By: Anna Hinds BA (hons) - Updated: 26 Sep 2012 | comments*Discuss
Winter Root Vegetables

Winter root vegetables – not the most inspiring phrase for the home cook, is it? But this neglected harvest can be used to make some of the best comfort food you’ll try. Take a look at our recipes for scrumptious side dishes and you’ll soon be piling up winter roots in your trolley!

Using Roots in Side Dishes

Starchy, sweet, savoury root vegetables make scrumptious sides. Don’t believe us? Just try making mashed potato with equal amounts of chopped celeriac and potato. Or steam carrots and swedes until very soft, then mash together with olive oil. Bake sweet potatoes in the oven, then split and top with crème fraiche. Here are some ideas for good old British roots:

  • Swedes are sometimes underrated – in Britain, they’re usually steamed, mashed, and served alongside the Sunday roast. But you can also enjoy them in a vegetable stew with cider and celeriac – served with cheese dumplings, it’s the perfect winter vegetarian meal.

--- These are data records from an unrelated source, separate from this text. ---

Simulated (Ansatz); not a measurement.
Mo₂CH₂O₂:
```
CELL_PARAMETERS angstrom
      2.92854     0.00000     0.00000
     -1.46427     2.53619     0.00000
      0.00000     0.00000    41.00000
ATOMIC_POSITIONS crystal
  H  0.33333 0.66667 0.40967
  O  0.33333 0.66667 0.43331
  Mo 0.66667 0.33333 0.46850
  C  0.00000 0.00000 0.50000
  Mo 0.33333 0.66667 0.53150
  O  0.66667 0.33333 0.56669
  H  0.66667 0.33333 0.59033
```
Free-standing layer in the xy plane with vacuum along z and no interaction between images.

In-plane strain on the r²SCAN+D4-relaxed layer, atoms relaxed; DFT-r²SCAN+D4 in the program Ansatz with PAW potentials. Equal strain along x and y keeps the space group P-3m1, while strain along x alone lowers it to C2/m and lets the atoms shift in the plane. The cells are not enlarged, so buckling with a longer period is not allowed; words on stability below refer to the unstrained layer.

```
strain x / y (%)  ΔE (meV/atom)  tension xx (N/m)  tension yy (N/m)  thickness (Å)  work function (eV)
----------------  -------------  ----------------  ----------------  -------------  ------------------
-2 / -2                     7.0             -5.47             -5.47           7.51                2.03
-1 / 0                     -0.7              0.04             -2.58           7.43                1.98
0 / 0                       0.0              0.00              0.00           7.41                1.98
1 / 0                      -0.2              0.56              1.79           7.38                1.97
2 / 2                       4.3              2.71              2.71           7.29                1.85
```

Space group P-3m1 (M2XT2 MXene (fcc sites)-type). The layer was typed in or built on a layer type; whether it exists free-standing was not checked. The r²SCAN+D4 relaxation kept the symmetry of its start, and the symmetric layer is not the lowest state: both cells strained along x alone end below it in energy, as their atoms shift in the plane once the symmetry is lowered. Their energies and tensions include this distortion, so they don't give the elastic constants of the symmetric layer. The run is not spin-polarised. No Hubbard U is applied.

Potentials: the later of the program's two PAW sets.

    Use swedes to make crunchy root vegetable crisps: clean and if necessary peel a selection of root vegetables (parsnip and celeriac are also good here). Preheat a pan with a couple of inches of groundnut oil, and peel wafer-thin slices from your swede. Drop a handful at a time into the hot oil, and remove when they’re golden brown. Cool on kitchen paper and sprinkle with salt to serve.

  • Celeriac is difficult to grow – not because it doesn’t like our climate but because it’s a very awkward little seedling! It requires time and patience to grow this knobbly, roughly spherical root. If you’re buying it, choose the medium-sized ones – “Be satisfied with plain big,” says Sophie Grigson, “as the colossal ones may have swelled up so far that the centre becomes spongy or hollow.”

    Its popularity has boomed in the past decade, and the French Remoulade is a great way to try it as a side dish. Peel and slice your celeriac, then cut the slices into finest matchsticks, dropping them into a dish of water acidulated with the juice of a lemon (to keep the sticks white). Dress them with good mayonnaise, then add lemon juice, Dijon mustard, and seasoning to taste.

Roasted Garlic & Rosemary Roots

You can use a selection of your favourite root vegetables in this versatile recipe.

You need:

  • 1 large swede, roughly chopped
  • 1 celeriac root, roughly chopped
  • 2 parsnips, roughly chopped
  • 2 large carrots, roughly chopped
  • 200g red potatoes, unpeeled and chopped
  • 2 heads garlic, unpeeled
  • 3tbsp olive oil
  • 3 sprigs fresh rosemary
  • Salt and pepper
  • 1 small glass (125ml) white wine

Make sure that all the vegetables are chopped into pieces of roughly the same size – about 2”. The celeriac and swede should be peeled, but the potatoes and parsnips will pass after a good scrub if they’re not too dirty.

Don’t peel the garlic – just separate the heads into cloves and put them, with the chopped vegetables, directly onto a roomy oven tray. Using your hands, toss the veg with the olive oil, halved rosemary sprigs and seasoning.

Spread them evenly on the tray. Pour the white wine carefully into the bottom of the tin and put into the middle of a hot oven at 180 (160 fan) degrees C. Bake until golden brown – 30-40 minutes.